Sunday, July 14, 2013

Where Are My Followers?

Unlike Hillary Clinton, when I opened a Twitter account, I didn't attract thousands of followers. More like one. This was back in the fall of 2008. I wanted to find an appealing way to stay in touch with my son, Alex. He suggested we tweet back and forth. Since I only hoped for a few pithy lines from him now and then, Twitter, with its 140-character limit, seemed the perfect medium.

Once I opened my Twitter account, I treated it as a private link to Alex rather than using it to expand my social network. Still, I loved our communications. Alex wrote clever, often hilarious, tweets to me, while I inclined toward overwrought poetic messages, such as this one:

"Saw a little fish leap out of the water with a littler fish in its mouth—beautiful and tragic."

Over time, our tweets petered out and we reverted to more traditional modes of communication, like phone and email. But it was fun while it lasted.

Recently, I decided to revive my Twitter efforts. I've been taking an online class that aims to help students use social media to increase the audience for their writing. But before tackling Twitter or Facebook, the instructor urged us to tweak our own blogs to make them as attractive as possible. Plus, I needed to come out of the closet. For the first time in many years of blogging, I created a home page that reveals my full name. In fact, you can access the home page by using the url barbarakriss.com.

One thing I've learned—it's hard as hell to keep up with 20-something techies when you're pushing 65. The recent redesign of my blog took me days of trial and error. At some point while I was tearing my hair out trying to get just the right background color, Alex decided to redesign his blog. As far as I can tell, it took him about five minutes and the result is fabulous.

Don't get me wrong. I had a fantastic experience trying out various templates, brushing up on my html, and taking risks (it seemed as if every time I altered the template code, I risked losing all my work). But my brain just doesn't have the hard wiring to do this stuff easily. And my brain is having an even harder time adapting to Twitter.

In order to generate traffic on Twitter, I have to tweet, or reply to other tweets, or retweet tweets I like. Preferably all three. The aim is to get lots of people to follow me. It helps to have a core group of followers to begin with and for that my contact list is the obvious place to start. Obvious, that is, if I weren't intent on protecting my privacy.

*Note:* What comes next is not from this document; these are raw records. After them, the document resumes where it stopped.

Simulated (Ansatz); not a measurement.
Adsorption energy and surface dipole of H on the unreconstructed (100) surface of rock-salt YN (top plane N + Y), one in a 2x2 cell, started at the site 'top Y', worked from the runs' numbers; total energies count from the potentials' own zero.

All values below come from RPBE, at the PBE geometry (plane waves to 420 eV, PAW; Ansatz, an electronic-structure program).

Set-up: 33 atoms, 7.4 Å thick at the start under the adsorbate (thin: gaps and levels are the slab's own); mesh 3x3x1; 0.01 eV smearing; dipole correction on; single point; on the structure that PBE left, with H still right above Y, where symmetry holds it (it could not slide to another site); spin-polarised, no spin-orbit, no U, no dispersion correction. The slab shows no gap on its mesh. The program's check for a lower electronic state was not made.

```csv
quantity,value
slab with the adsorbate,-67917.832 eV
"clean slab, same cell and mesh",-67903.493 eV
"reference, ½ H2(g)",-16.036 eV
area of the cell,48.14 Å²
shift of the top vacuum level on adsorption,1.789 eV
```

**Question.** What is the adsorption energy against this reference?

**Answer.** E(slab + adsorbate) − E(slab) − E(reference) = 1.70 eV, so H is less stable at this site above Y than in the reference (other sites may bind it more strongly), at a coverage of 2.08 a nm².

Twitter offers to search my contacts for friends who are already on Twitter, but that means I have to grant Twitter access to my contact list. I can't seem to get comfortable with that idea. Sure, I realize that Google already knows just about everything there is to know about me, but the thought of extending that to Twitter, or Facebook for that matter, fills me with vague paranoia. It was a major leap for me to associate my blog with my actual last name. Letting Twitter tap into my contact list seems like a bridge too far, at least for now.

Instead, I've started following people and organizations connected to areas I find interesting, like animal rights and aging. I've responded to tweets by people like Michael Pollan and Mark Bittman when I have something to say, but also in the hope that I'll gain some followers. It's been fun, time-consuming (some would say time-wasting), and has yet to yield me more than a few new followers. So much for promoting my writing, which there hasn't been much of lately anyway, in part due to the fact that I'm spending so much time on Twitter.

Maybe it's my age cohort—if most of my potential audience tends not to use Twitter, how will I create my desired social network by using it myself? On the other hand, if people who might enjoy my blog are on Twitter, how do I find them? Which leads to the larger question, why do I want to find them? But that's a subject for another blog, or better yet, a psychotherapist.

Meanwhile, there's so much about Twitter I haven't even begun to understand, like how to use hashtags effectively. If any of you have insights to share, please post a comment. Or better yet, tweet me @bkriss.

2 comments:

  1. Good for you for taking the risks and challenging yourself! I'm still at the stage of, "why would I want to express my opinions to someone I don't know??" But if I could get my son to communicate....ahh, that would be a different story!!